The ACSM / Coca-Cola collaboration known as the Global Energy Balance Network (GEBN) has suffered several serious setbacks. The University of Colorado, home to GEBN co-founder James Hill, returned a $1 million grant to Coca-Cola.
Coca-Cola Vice President Rhona Applebaum has resigned. Applebaum was Coca-Cola’s Chief Science and Health Officer. Coca-Cola won’t replace her. And now Coca-Cola has announced that it will not longer work with the GEBN.
To make matters worse, Candice Choi at the Associated Press has obtained internal emails between GEBN officials and Coca-Cola. While GEBN claimed that Coca-Cola didn’t influence the GEBN, these emails show that Ms. Applebaum had a significant role in directing the network. Choi discovered that, “Coke helped pick the group’s leaders, edited its mission statement and suggested articles and videos for its website.”
Will the GEBN Ever Come Clean?
Perhaps the GEBN’s only hope now is to come clean and apologize for misleading the public. Instead, the GEBN is doubling down on deception.
GEBN co-founder Gregory Hand is the Dean at the West Virginia University School of Public Health, and a Fellow of the ACSM. A Dominion Post article published on 11/26/2015, entitled “WVU research not connected to Coke funds” quotes Hand stating, “While I still am involved in discussions with the network about its future, there is no GEBN money at WVU.” Perhaps this is true, but one may hesitate to take the GEBN at its word.
Hand continued, stating that,
The only Coke funding that flows to WVU is a small subcontract with South Carolina for consultation and data analysis on the research projects that were funded by Coca-Cola.
It doesn’t take much digging to disprove the ACSM fellow’s assertion. Coca-Cola’s misnamed “Transparency” database shows three direct Coca-Cola donations to WVU. These donations do not mention the University of South Carolina, consultation, or data analysis:
Coca-Cola paid at least $24,000 to WVU in 2015. That includes one grant specifically to Hand’s school, the WVU College of Public Health. In his role as dean, did Hand simply not notice the Coca-Cola funding his school received this year?
As we’ve covered, Coca-Cola’s “Transparency” website only gives a glimpse at Coke’s academic influence. WVU exemplifies this; not listed on the Coca-Cola “Transparency” database is WVU’s “partnership” with Coca-Cola, continuous since 2002.

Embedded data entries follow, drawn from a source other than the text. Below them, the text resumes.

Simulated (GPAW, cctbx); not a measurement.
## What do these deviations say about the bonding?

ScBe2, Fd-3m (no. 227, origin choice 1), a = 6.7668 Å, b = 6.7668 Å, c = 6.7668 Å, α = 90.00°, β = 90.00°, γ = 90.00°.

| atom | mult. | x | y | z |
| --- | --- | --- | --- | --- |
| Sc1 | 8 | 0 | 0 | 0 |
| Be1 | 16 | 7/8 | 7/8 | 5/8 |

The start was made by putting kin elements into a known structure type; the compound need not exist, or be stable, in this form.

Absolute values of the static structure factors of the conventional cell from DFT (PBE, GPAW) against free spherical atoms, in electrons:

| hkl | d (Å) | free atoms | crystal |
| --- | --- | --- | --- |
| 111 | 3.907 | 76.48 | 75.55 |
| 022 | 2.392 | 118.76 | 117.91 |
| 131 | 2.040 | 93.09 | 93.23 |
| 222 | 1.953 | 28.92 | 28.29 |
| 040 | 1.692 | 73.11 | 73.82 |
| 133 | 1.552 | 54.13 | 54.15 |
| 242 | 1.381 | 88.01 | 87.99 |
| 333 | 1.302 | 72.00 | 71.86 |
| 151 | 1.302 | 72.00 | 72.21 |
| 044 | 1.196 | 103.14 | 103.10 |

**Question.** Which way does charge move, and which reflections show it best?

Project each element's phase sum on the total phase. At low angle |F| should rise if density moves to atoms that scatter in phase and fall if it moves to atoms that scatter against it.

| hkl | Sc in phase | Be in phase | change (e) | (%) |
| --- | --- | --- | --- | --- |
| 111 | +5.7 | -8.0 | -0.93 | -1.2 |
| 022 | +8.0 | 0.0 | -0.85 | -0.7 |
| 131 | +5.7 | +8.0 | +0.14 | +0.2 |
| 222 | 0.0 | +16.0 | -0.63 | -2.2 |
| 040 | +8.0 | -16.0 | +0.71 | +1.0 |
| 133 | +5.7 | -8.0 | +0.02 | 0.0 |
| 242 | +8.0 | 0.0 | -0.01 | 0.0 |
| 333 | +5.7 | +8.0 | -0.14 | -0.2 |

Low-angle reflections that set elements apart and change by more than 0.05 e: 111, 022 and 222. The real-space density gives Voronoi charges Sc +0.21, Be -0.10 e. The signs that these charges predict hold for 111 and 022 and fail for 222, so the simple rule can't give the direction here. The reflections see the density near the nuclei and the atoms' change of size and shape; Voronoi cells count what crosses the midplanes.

This pouring rights agreement gives Coca-Cola “exclusive availability for Coca-Cola products across all WVU’s campuses and athletic facilities.” In return Coca-Cola is paying “$50,000 to WVU over the next five years for a University sustainability program.” Furthermore, Coca-Cola is dedicating “$600,000 over the same time period to WVU’s general scholarship fund.”
With fewer than 15 minutes of research, we’ve discovered at least $664,000 in direct Coca-Cola grants to WVU. And none of this funding mentioned anything about the University of South Carolina. It remains unclear whether GEBN co-founder Gregory Hand deliberately misled the press about his school’s Coca-Cola funding, or if he was simply ignorant.